Boris Smus

interaction engineering

Crunching numbers for the NHL finals

Now that the Vancouver Canucks are in the NHL Finals, a special visit to Vancouver is in order. Unfortunately, the recently posted schedule really sucks. There’s just one weekend game, and the rest are spaced in such a way that I can only hope to see Game 5 (if it happens) and either Game 4 or Game 6 (if it happens) if I manage to work from home half of the week. The question is: which game to choose? I want to be in Vancouver when the Canucks take the cup!

Yay math!

Being super nerdy, I decided to throw math at the problem. Brushing up on probability, I calculated the odds of a series ending at each game (4-7). For a series to end in game 4, one team has to win all four games. The odds of this, given a 50% chance for each team to win, is (1/2)^4. Since there are two teams, multiply by two, resulting in a 1/8 chance. You can do similar calcuations to get the following odds:

p(4)   p(5)   p(6)   p(7)
0.125  0.25   0.3125 0.3125

Based on this distribution, it seems that game 6 is more likely to see the end of the series than game 4, but then I would risk missing a game 4 victory. Arthur Benjamin would be proud of me (unless my numbers are wrong).

A bit of history

Historical data tells a different story. As it turns out, the NHL is really old, dating back to 1927, but the league switched to best-of-7 scoring in 1939. Wikipedia has a great chronology of NHL playoffs, complete with scores and brackets.

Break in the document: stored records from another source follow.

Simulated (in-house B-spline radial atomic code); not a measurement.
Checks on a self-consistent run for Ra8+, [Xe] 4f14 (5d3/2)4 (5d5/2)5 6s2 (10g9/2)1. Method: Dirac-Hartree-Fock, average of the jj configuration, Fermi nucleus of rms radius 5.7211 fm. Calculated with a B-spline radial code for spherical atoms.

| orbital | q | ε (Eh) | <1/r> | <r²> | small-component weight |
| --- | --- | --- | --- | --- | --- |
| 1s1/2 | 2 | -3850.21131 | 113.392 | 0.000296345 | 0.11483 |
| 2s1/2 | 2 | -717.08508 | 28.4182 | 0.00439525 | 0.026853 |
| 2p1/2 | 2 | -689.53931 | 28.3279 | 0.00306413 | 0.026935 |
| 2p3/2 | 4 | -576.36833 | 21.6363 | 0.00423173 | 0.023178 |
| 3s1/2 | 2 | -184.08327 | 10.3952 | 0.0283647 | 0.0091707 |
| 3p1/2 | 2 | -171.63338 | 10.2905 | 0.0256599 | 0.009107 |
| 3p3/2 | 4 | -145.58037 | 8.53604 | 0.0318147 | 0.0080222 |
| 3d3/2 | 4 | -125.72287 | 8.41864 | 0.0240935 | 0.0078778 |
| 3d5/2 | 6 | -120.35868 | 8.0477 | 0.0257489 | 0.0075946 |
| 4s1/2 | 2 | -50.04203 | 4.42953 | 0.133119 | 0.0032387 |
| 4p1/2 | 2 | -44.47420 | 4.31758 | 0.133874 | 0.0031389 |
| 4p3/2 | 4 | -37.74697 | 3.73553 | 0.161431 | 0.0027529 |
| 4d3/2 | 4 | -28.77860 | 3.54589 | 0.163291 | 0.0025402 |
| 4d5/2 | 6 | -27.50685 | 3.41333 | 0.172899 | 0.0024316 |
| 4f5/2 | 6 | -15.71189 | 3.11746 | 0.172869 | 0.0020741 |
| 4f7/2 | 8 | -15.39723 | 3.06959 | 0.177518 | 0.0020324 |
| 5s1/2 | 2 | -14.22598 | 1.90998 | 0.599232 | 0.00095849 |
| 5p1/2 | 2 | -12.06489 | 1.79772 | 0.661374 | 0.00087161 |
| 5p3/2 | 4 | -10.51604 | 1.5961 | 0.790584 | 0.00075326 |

I analyzed series scores from all playoff games in the last 25 years (since 1985) by fetching raw wikipedia articles via wget and running them through a python script. Older records can also be found on wikipedia, but they are buried inside other pages, in harder to parse formats.

for year in {1985..2011} do
  wget -O ${year} "http://en.wikipedia.org/w/index.php?title=${year}_Stanley_Cup_playoffs&action=raw"
done

This yielded the following distribution for playoff games, based on 383 matches:

p(4)   p(5)   p(6)   p(7)
0.16   0.24   0.33   0.27

For finals games only, the distribution is more skewed, probably in part due to a shortage of data (just NN finals games from the wikipedia page), but finals game history is probably a better predictor for finals games than all playoffs games, so this is worthwhile:

p(4)   p(5)   p(6)   p(7)
0.28   0.24   0.27   0.21

Here are all three distributions plotted in a graph:

graph

Analyzing...

The most striking thing about this graph is the huge difference between finals history and stats, especially in the 4 game series scenario. Perhaps some teams just buckle under the pressure, while their opponents remain steadfast. Or this is just a statistically insignificant fluke that can be attributed to having an insufficiently large sample of finals matches.

As expected, the historical distributions are skewed toward the series finishing in Game 4 due to unequal strength between teams. In other words, if one team is stronger than another, then the odds of that team winning each game would be greater, making the series shorter on average.

Decision!

Armed with numbers, I can decide whether to pick Game 4 or Game 6. Here are the odds of seeing the Canucks (yeah yeah, maybe the Bruins) win in games 4 or 5, compared to 5 or 6, as calculated from each of the three methods:

         Game 4 or 5            Game 5 or 6
Stats        38%                    58%
Playoffs     40%                    57%
Finals       52%                    51%

Interesting. Given how annoying it would be to miss a Game 4 victory and how favorable the finals history-based odds look, I’ll go for 4 and 5. Now to try to work from home, book flights and bask in Canuck glory!